Like a majority of galaxies, there is a supermassive black hole called Sag A*, at the centre of our home galaxy, the Milky Way (What is a black hole?).This black hole is equal to about four million suns, but this mass is compacted inside a small space and that’s why the gravity is so high. A variety of stars orbit Sag A*, and it is due to there orbits that we are able to infer Sag A*’s presence because otherwise black holes are so dense that even light cannot escape them, making them impossible to see.
Scientists have been trying to image this galactic centre and now a new video zooms into the centre of the galaxy to take a much closer look. The video starts with a broad view of the Milky Way and then dives in towards the black hole. A swarm of stars can be seen orbiting an invisible object.
As we get closer to it, we see these stars, as observed by the NACO instrument on ESO’s Very Large Telescope (the last observation being from 2019). As we zoom in further, we see stars even closer to the black hole, observed with the GRAVITY instrument on ESO’s Very Large Telescope Interferometry in mid-2021.

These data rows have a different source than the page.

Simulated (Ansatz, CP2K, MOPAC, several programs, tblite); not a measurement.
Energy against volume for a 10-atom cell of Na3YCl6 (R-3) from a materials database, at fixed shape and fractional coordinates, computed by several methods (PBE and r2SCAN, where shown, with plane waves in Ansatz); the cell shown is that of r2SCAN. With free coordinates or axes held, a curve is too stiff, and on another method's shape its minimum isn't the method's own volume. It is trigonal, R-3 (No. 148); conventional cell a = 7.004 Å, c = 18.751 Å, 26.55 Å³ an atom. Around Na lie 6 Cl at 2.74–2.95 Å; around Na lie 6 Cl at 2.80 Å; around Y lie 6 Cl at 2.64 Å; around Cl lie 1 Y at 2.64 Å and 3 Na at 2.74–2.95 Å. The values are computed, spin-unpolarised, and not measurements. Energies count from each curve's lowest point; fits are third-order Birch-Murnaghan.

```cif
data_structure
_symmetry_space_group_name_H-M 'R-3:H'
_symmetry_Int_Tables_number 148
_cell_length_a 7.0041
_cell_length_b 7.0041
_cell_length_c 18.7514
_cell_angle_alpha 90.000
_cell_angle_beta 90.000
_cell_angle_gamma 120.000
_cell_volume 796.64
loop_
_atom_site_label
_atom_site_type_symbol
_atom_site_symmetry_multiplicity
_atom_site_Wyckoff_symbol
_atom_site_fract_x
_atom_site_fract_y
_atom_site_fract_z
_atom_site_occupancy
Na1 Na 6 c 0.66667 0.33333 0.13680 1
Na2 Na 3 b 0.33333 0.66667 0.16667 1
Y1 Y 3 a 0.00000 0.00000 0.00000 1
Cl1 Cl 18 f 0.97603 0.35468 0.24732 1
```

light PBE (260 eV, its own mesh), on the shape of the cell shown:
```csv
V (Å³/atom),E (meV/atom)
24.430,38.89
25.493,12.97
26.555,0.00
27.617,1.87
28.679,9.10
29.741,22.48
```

Star S300 has never been seen before and star S29 is seen whipping around it at great speeds (8,740km per second) just 13 blllion km away from Sag A*. These latest observations, confirm that the stars follow paths exactly as predicted by General Relativity for objects moving around a black hole of mass 4.3 million times that of the Sun.
This is the most precise estimate of the Milky Way’s central black hole mass to date, with a precision of about 0.25%.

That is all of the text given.